The Corporate Shift: How Millennials Are Changing the World
To understand the changes that are taking place in the workplace, one important factor to consider is the different generations. There are always exceptions to the rule, but I am referring to some general characteristics of a few generations that had an impact in the business world.
My parents’ generation—mostly baby boomers—were raised, for the most part, to follow a very clear, straight path. That path was to get an education, get married, and find a decent job to pay the bills. Many of them had the same job for more than 20 years and retired. They mostly viewed their “jobs” as just a means to make money and they did not question whether it was fulfilling or not. This was life as it was defined for them. It was selfish to think otherwise. They worked for money, and were respectful of and obedient to authority. They were grateful to have a job, especially one that many would desire. This was the mindset at the time. The companies gave them a feeling of stability; they invested in their people and were relatively loyal. Their generation also fought for some human rights and paved the way for a better world. I am grateful for that.
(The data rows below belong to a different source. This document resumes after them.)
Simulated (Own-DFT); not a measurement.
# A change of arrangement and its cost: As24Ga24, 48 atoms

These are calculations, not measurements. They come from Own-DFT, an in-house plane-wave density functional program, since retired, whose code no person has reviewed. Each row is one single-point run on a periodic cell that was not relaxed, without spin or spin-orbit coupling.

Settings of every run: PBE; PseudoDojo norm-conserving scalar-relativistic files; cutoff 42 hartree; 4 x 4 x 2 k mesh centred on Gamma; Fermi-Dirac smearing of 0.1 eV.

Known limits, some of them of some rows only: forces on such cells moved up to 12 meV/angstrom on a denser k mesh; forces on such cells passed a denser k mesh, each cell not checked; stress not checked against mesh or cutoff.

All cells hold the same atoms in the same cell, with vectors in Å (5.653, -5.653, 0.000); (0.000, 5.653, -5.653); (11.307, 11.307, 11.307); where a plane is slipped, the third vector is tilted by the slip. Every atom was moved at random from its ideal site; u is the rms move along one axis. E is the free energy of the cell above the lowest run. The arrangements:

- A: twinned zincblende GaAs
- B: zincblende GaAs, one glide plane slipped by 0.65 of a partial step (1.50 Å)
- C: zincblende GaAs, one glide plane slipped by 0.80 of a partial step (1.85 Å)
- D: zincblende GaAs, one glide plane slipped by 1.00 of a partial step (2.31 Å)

My generation started asking deeper questions. Is there a better life somewhere else? Do I feel fulfilled in my job where I spend 40-50 hours a week? How on earth am I supposed to act differently at work and in my personal life? Is this the life I want? It did not always feel right just to have a job. We started looking for fulfillment in our lives. The conventional path did not satisfy us. We started taking more risks. It was painful for our parents to watch us leave “stable” jobs as they saw it just because we did not find enough meaning or because our values were conflicting with the company goals.
In the meantime, some corporations started changing too. When they were striving to be the best place to work, proud to offer the best salaries, and hiring and retaining the most qualified employees, at some point, they decided to only pay attention to their shareholders. They lost touch with their clients and their employees. Employees became merely numbers or machines. They forgot that the only things that matter are human beings; the people working for them, the people who will buy their services, and their communities. They stopped being inspiring and felt like their employees needed them more than they did. It started becoming very easy to let go of people. Many of us experienced in many occasions that getting rid of office furniture in an office was harder to get rid of than employees. Even when businesses genuinely had to downsize to survive (I am not denying businesses exist to make money and there are times you need to let people go), they forgot to acknowledge their employees for all their hard work and accomplishments. People were treated like stuff.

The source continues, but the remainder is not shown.